Multicollinearity in WLS regression

I run a weighted-least squares regression to account for the heteroscedasticity in my data. When I examine the Pearson correlations between all predictor variables, I can't detect high collinearity. However, when I apply WLS with the inverse of the variance as my weights and then screen the variance inflation factors of the regression, I find VIFs far above 10.

My question is: Does WLS always suffer from multicollinearity in my case as the weighting with the inverse of the variance necessarily leads to higher dependencies of the predictors?
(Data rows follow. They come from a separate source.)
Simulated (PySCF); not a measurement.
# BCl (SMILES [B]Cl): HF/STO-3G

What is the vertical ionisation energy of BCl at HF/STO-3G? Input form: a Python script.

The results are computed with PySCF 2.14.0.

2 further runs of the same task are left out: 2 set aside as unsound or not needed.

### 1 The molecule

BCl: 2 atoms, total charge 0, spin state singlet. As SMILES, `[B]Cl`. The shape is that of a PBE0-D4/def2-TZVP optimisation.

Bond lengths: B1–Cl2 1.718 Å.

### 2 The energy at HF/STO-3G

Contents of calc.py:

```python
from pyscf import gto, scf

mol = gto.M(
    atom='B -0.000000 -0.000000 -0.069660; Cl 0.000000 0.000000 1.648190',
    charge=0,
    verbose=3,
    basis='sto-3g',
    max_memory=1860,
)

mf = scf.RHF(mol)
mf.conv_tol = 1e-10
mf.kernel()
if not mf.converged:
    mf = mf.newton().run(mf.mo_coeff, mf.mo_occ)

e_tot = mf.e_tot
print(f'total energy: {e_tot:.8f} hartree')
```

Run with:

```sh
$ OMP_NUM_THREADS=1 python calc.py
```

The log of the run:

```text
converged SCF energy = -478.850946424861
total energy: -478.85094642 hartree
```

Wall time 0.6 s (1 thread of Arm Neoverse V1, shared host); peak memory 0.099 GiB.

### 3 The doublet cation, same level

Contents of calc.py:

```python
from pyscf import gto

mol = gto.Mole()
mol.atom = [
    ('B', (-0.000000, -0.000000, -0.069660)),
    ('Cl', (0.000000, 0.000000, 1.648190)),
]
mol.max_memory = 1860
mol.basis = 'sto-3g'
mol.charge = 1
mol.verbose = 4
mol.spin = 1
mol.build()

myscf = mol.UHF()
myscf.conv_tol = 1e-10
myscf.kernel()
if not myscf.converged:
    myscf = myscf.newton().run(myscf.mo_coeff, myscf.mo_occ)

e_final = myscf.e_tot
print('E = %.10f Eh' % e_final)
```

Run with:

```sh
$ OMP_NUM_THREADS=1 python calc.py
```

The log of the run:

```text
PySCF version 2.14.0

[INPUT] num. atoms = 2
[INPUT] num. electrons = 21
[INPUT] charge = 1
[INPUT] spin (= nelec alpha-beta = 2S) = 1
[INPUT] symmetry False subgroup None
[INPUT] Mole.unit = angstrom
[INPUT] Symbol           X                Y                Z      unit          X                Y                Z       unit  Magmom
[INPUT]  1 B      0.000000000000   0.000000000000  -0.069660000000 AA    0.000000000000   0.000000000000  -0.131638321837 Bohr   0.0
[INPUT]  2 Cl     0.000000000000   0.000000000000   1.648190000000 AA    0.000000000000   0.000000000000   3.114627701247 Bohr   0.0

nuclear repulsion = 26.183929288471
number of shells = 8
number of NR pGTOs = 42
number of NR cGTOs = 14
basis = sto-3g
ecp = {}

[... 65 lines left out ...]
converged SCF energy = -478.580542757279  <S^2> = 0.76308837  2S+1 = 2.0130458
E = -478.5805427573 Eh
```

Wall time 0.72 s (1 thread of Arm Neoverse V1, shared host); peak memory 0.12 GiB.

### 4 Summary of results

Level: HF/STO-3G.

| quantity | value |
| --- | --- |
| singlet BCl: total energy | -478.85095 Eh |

• Just to clarify: why should weighing with the inverse of squared residuals generate dependence among the regressors? The off-diagonal elements are all still 0. Also, is there any good reason you are using WLS as opposed to OLS with robust standard errors? – ChinG Oct 30 '15 at 19:10
• How many variables do you have? What are the VIFs if you fit an OLS model ignoring the heteroscedasticity? – gung - Reinstate Monica Oct 30 '15 at 20:15
• @ChinG Off-diagonal elements of what? Dependence among the regressors would naturally be evaluated by means of their covariance matrix (or, in the case of WLS, their weighted covariance matrix). The only times those off-diagonal elements are zero is when all regressors are orthogonal (which is rare except for designed experiments with no missing values). – whuber Oct 30 '15 at 20:27
• Off diagonal elements of the variance-covariance matrix. For WLS, we set the off diagonal elements to 0. If one wants dependence (autocorrelation, clustering etc) across error terms, one could implement a more general GLS estimator. – ChinG Nov 1 '15 at 14:17

It's a great question, because it concerns an important and fundamental issue about multiple regression. The answer is that weighting can change the VIF (a measure of collinearity among the regressors) by arbitrary amounts up or down (with a lower limit of $1$).
To see why that is, consider a model with two regressors $X_1$ and $X_2$. (We do not have to consider the response variable: it plays no role in computing the VIF.) Here is a scatterplot of 50 observations, with the symbol areas proportional to the weights:
If those weights were not applied, clearly the correlation would be strongly positive, because the points line up closely along a positively sloping line. Indeed, their (unweighted) VIF is $13.54$: large enough to drive one to investigate this model carefully for effects of collinearity. (Rules of thumb assert that VIFs above $5$ or $10$ begin to be of concern.)
The weights, though, throw the correlation in altogether a different direction. The points with the heaviest weights tend to be negatively correlated: some towards the upper left, others toward the lower right. These cause the weighted correlation to be nearly zero. Indeed, the VIF for these weighted data is merely $1.44$: low and benign.